100 Dollar Barrel Oil Shows Oil Speculators Really Dictate the World Economy

by

Dr. Sherman N. Miller

11/17/2007

As the 2008 Presidential Election gains focus to everyday Americans, the key issues that will decide the next US President are dawning. If the adage that people vote with their pocketbooks is true, then Republican presidential hopefuls ought to be concerned that oil at roughly 100 dollar per barrel is making President George Bush and the US Congress look politically impotent on a global level at bringing economic relief to the American People.

It is difficult to believe that the economies in India and China have developed so fast that they are under-girding the current sky-scraping oil price. I suspect, rather, that the eagerness of some in the news media to forecast doom and gloom has created a self-fulfilling prophecy that has allowed inflated oil prices based on speculation versus legitimate economic fundamentals. Surely the oil speculators will exploit windfall money opportunities to drive up oil prices when the news media conditions the general public to see high oil prices as the new paradigm.

A major investment fund manager shared with me once that he had refused to be drawn into the dot.com so-called "gold rush" even though many people felt his decision was not wise. He argued that the fundamentals simply did not justify the dot.com business model. The subsequent failures in the dot.com industry clearly suggest that the investment fund manager was right.

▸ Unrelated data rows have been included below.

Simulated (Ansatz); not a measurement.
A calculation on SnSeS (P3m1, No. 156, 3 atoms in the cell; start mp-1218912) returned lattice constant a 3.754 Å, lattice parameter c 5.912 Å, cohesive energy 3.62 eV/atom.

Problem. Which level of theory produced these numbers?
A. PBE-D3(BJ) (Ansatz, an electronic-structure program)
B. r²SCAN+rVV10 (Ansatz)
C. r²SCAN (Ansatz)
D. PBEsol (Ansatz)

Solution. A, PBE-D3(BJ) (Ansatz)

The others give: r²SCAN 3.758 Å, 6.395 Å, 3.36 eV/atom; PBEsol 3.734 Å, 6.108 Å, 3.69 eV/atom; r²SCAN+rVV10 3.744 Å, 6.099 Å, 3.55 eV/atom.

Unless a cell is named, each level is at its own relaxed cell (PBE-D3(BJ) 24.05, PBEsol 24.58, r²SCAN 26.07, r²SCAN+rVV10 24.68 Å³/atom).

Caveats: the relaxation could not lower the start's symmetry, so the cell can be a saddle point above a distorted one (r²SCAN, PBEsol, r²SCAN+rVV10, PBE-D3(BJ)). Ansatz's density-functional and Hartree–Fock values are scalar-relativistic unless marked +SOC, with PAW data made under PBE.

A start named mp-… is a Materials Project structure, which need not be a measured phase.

Today, we have a second gold rush dying out in the 2000 to 2010 decade due to the sub-prime mortgage industry debacle. Once again, market fundamentals were ignored (many people are not able to afford the loans sold to them). We see billions of dollars in losses at major corporations who speculated on sub-prime mortgages. We also see the world economy now rattled by the US sub-prime mortgage crisis.

I am arguing that speculators ignored sound market fundamentals on two occasions that caused billions of dollars to vanish and corporate values to plummet. Hence, it becomes apparent that the oil market may expect a major correction soon where the price of oil collapses to roughly 30 dollars a barrel. The General Motors report of a 39 billion dollar loss created fissures in the global oil market because high automobile gas consumption is one of the key drivers of the world market value of oil. Thus, it is tomfoolery to think that oil speculators can keep the US automobile industry teetering on bankruptcy while indefinitely maintaining the high cost for energy.